Adobe Ends Creative Suite, New Software Versions Will Only Be Available Through Creative Cloud
About a year ago, Adobe announced that they were going to be offering subscriptions for their software through what they were calling Creative Cloud. Besides being a monthly subscription instead of a one-time fee, Creative Cloud also offers other advantages like being able to view and share work from any device through specific applications. Back in March, Adobe killed off boxed versions of the Creative Suite, suggesting that they were going to move away from CS altogether, and starting in June, they’re doing just that: future versions of Creative Suite will only be available through Creative Cloud. Click through for more from Adobe on the announcement.
This is what Adobe said on their site:
In order to accelerate the rate at which we deliver new features and services, and to ensure that we do so with the highest level of quality, we are focusing all of our efforts on Creative Cloud.
Given this, the CC applications will be available only as part of Creative Cloud. We will continue to sell and support Adobe Creative Suite® 6 applications, and will provide bug fixes and security updates as necessary. We do not, however, have any current plans to release new versions of our CS applications.
You will continue to install and use the creative applications on your desktop just as you always have, but the apps will increasingly be part of a larger creative process centered on Creative Cloud.

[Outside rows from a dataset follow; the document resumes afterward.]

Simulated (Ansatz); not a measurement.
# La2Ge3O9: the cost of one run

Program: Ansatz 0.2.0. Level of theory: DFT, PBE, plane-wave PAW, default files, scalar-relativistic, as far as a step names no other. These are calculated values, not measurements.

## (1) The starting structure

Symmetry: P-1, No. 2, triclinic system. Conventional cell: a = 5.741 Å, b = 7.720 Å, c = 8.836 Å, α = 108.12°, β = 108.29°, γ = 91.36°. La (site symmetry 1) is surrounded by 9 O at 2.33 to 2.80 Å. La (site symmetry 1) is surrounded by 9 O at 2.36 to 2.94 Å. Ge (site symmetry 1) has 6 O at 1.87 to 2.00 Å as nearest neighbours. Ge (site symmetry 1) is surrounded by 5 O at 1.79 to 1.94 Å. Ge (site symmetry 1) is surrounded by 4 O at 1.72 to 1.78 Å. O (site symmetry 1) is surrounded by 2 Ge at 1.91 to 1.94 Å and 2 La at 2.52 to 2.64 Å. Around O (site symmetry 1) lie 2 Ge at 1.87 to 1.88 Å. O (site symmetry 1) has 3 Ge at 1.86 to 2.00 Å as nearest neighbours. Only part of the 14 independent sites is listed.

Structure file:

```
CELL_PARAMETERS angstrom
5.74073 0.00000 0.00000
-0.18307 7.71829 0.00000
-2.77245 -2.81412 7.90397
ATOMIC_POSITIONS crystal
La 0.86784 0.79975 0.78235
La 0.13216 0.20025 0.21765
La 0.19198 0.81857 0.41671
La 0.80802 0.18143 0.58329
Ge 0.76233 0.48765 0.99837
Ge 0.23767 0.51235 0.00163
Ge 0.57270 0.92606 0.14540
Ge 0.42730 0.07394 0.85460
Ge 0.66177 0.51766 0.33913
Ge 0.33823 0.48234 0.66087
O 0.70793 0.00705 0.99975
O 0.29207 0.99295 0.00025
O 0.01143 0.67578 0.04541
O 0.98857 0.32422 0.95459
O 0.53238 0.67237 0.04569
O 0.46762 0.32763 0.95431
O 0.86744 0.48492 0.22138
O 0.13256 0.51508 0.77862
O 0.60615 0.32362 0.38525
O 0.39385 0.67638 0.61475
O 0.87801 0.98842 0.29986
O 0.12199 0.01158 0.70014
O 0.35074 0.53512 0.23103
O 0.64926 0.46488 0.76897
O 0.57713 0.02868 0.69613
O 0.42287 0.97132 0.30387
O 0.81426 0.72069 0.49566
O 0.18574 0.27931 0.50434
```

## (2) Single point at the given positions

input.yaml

Premiere, Photoshop, InDesign, Dreamweaver, and Illustrator will all be branded as CC applications going forward, and the only way you’re going to be able to purchase them is through the Creative Cloud. The big difference between owning the software and purchasing through Creative Cloud is that if you decide to stop paying the subscription for a period of time, you no longer have access to the software.
Adobe also announced that they are going to integrate Behance into their applications more heavily:
With this update, creative files can be stored, synced and shared, via Creative Cloud, on Mac OS, Windows, iOS and Android; and Behance, the world’s leading online creative community, is integrated with Creative Cloud, so customers can showcase work, get feedback on projects and gain global exposure.
Adobe is currently doing 30 day free trials, but their plans range from $20-$50 depending on the option you choose and the length of the contract. Adobe still plans to support CS6 and allow you to purchase that version, but it will be all Creative Cloud from now on for new versions.
[Update]: Since many are asking about it, I’m adding this from their FAQ on Creative Cloud:
Do I need ongoing Internet access to use my Creative Cloud desktop applications?
No. Your Creative Cloud desktop applications (such as Photoshop and Illustrator) are installed directly on your computer, so you won’t need an ongoing Internet connection to use them on a daily basis.
You will need to be online when you install and license your software. If you have an annual membership, you’ll be asked to connect to the web to validate your software licenses every 30 days. However, you’ll be able to use products for 180 days even if you’re offline.
Disclosure: Adobe is a nofilmschool advertiser.